Chris has a master's degree in history and teaches at the University of Northern Colorado.

Some of the first great examples of architecture in India come from the Mauryan Empire. In this lesson, we'll explore these structures and see how they reflected other changes that the Mauryan emperors sponsored in the subcontinent.

The Mauryan Empire

Throughout history, there's a common trend of great architecture coming from great rulers. It's not surprising; powerful leaders amassed lots of wealth, controlled well-organized societies, and tended to have enough hubris to enjoy seeing monuments built in their own honor. Let's be honest, can you blame them? Well, one place where we can certainly see a correlation between the power of a ruler and the quality of architecture is in ancient India. From roughly 321-185 BCE, much of the subcontinent was under the control of the Mauryan Empire. The most powerful of the Mauryan emperors, and one of the most famous rulers in Indian history, was Ashoka. How do we know that Ashoka was amongst the most powerful rulers in the history of this massive subcontinent? It's easy--we just look at the architecture.

Ashoka and Architecture

Ashoka expanded the borders and influence of the empire to its height. As he did, his architectural influence spread across India. Part of this was through his acumen for maintaining consolidated power. When Ashoka passed an imperial decree, he often had it carved into sandstone pillars that were erected across the empire. These pillars are the oldest examples of monumental sculpture in India, with more than 40 found across the subcontinent. They were often topped with expertly-crafted lion sculptures, as well.

A pillar of Ashoka

Ashoka's influence was seen throughout India in the form of these pillars, but also through another trait. Sometime before 254 BCE, Ashoka converted to the growing religion of Buddhism and dedicated his reign to spreading it across his empire. Ashoka's conversion set a long precedent of Buddhist rulers in India and has often been compared to Constantine's conversion of the Roman Empire to Christianity. It was through his support of Buddhism that Ashoka's architectural legacy was secured.

The Sanchi Stupa

We can begin to understand the impact of Ashoka's conversion through a few very important architectural sites in India. The first is the Sanchi Stupa. In the Buddhist tradition, great teachers were buried in mounds like little hills. These burial mounds represented mountains (a common symbol in Buddhist teachings for the struggle of life and path to enlightenment) as well as the shape of a person seated in meditation. The base of the stupa represents the crossed legs, the middle portion represents the body, and the top piece represents the head. They were important sites for Buddhists to come and meditate, and both visiting and building stupas were believed to have karmic value.
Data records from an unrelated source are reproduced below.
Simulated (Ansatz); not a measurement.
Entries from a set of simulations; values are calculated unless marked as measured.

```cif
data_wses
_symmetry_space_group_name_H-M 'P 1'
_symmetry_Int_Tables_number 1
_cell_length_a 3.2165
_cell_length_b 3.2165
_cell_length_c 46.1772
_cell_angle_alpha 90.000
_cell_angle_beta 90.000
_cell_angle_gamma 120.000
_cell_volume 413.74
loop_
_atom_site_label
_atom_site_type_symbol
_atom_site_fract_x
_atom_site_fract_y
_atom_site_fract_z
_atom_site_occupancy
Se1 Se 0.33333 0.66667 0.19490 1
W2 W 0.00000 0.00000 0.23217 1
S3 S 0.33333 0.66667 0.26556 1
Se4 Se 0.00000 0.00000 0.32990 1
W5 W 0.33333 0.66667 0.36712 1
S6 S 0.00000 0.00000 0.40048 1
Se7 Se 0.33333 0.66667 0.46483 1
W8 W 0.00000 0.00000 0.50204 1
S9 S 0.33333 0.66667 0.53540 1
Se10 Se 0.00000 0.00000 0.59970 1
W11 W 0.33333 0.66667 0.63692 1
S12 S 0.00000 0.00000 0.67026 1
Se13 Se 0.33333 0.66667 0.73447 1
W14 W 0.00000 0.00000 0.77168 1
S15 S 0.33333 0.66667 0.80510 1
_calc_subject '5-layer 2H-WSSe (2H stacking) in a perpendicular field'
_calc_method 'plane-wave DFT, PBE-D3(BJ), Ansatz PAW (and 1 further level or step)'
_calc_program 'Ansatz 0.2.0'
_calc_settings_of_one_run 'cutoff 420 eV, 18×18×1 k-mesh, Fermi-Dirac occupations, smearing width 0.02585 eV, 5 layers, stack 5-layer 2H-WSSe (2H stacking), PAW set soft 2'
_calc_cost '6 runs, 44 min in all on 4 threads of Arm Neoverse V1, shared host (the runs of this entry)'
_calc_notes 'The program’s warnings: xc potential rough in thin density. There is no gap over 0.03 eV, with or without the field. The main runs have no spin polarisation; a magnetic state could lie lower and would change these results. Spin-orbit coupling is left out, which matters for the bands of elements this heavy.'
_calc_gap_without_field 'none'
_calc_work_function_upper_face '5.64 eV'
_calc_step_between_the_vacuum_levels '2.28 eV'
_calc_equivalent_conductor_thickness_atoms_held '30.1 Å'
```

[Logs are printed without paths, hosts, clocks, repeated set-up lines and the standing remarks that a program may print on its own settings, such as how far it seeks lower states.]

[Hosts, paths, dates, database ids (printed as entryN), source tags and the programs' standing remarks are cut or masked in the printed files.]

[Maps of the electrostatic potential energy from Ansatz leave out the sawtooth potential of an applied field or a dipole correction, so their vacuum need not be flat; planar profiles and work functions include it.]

Ashoka was said to have built roughly 84,000 stupas across his empire and to have divided the ashes of the Buddha's earthly body amongst them. That may give you an idea of how dedicated he was to spreading Buddhism. The stupa at Sanchi, however, was the most important. Built near the birthplace of Ashoka's wife, Queen Devi, it was the center of much Buddhist activity in the Mauryan Empire and the nexus of a major spiritual complex that would develop around it.